Irs crypto

The IRS (Internal Revenue Service) has announced the postponement of the new tax reporting rules for crypto to January 1, 2026, giving digital asset brokers more time to adapt to regulatory requirements. This delay represents a response to concerns about the current readiness of centralized platforms in handling the new standards.

New fiscal rules for crypto: the postponement of the IRS

The regulations originally planned for 2025 aim to improve tax transparency for crypto transactions. Brokers were supposed to determine and report the cost basis of digital assets held and sold on their platforms.

The cost basis is a key element for calculating the gain or loss resulting from the sale of crypto. In the absence of an explicit choice by investors, the default accounting method would have been FIFO (First-In, First-Out), which considers the first unit purchased as the first sold.

The postponement to 2026 was motivated by the following reasons:

  1. Insufficient preparation of brokers: Many centralized platforms lack the infrastructure to support specific identification methods, which would allow investors to select which units of crypto to sell.

  2. Complexity of technical requirements: Implementing systems to calculate and report the cost basis requires significant updates in technological platforms, with high development costs and time.

  3. Greater regulatory clarity: The postponement allows the IRS to further work on the rules, addressing any regulatory ambiguities and simplifying the process for brokers and taxpayers.

Implications for brokers and investors

The delay offers advantages to both brokers and investors:

  • For brokers: an additional year to develop systems that ensure compliance with the new tax requirements. This is particularly important for platforms that do not yet have the necessary technologies to accurately track the cost basis.

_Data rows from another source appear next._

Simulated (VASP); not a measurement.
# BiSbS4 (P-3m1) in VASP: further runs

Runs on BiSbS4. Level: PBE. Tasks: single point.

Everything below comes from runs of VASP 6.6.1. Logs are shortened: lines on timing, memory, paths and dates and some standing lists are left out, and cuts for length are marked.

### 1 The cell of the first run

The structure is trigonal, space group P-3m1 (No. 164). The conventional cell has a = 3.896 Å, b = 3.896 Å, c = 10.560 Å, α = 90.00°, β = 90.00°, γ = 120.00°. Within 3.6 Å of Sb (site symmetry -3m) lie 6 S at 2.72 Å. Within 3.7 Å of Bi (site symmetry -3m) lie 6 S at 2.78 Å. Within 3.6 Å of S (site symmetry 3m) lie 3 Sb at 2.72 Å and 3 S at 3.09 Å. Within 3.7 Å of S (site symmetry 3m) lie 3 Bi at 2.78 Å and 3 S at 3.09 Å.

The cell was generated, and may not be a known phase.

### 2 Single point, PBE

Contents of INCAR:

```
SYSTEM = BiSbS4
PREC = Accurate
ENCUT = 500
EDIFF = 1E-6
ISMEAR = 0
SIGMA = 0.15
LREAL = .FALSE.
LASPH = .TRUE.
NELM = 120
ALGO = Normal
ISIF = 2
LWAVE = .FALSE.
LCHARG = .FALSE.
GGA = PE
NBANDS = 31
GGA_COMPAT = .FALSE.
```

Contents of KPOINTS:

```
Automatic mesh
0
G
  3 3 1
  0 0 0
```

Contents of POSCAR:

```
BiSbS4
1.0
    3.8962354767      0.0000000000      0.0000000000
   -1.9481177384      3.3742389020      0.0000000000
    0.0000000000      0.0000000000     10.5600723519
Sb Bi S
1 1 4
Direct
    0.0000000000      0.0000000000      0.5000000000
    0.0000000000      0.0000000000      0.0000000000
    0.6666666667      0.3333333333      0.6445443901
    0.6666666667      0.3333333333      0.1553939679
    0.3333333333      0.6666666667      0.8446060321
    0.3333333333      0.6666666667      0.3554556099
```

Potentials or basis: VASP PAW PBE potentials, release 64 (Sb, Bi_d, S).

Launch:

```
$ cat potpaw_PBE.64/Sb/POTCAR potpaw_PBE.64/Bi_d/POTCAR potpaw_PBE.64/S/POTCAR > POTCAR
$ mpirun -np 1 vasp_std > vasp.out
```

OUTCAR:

  • For investors: more time to plan accounting strategies that optimize the tax treatment of crypto transactions. Investors can choose among alternative accounting methods (e.g., LIFO – Last-In, First-Out), if supported by brokers.

In recent months, the IRS has introduced additional measures to strengthen the tax regulation of crypto:

  • June 2024: New tax regimes have been established for crypto transactions. The rules related to DeFi (decentralized finance) and non-custodial wallets have been temporarily postponed for further reviews.

  • August 2024: The IRS has released an updated version of the tax form 1099-DA, simplifying the reporting of crypto transactions and enhancing privacy, for example by removing wallet addresses and transaction IDs.

  • December 2024: The tax rules for DeFi brokers have been finalized, aligning them with traditional standards for assets. This change aims to make tax compliance easier for taxpayers.

What to expect for the future

The postponement of fiscal rules to 2026 does not reduce the importance of compliance for investors and brokers of crypto.
With the growing attention of the IRS towards the sector, it is likely that further measures will be introduced to ensure that digital transactions are fully traceable and taxed appropriately.

Investors are encouraged to closely monitor regulatory developments and consult tax advisors to prepare for the upcoming changes. Meanwhile, brokers should use the extra time to update their systems and ensure they are ready to comply with the new standards by 2026.

With these new rules, the IRS aims to build a more transparent and compliant crypto ecosystem, reducing tax evasion and harmonizing the treatment of digital transactions with other financial instruments.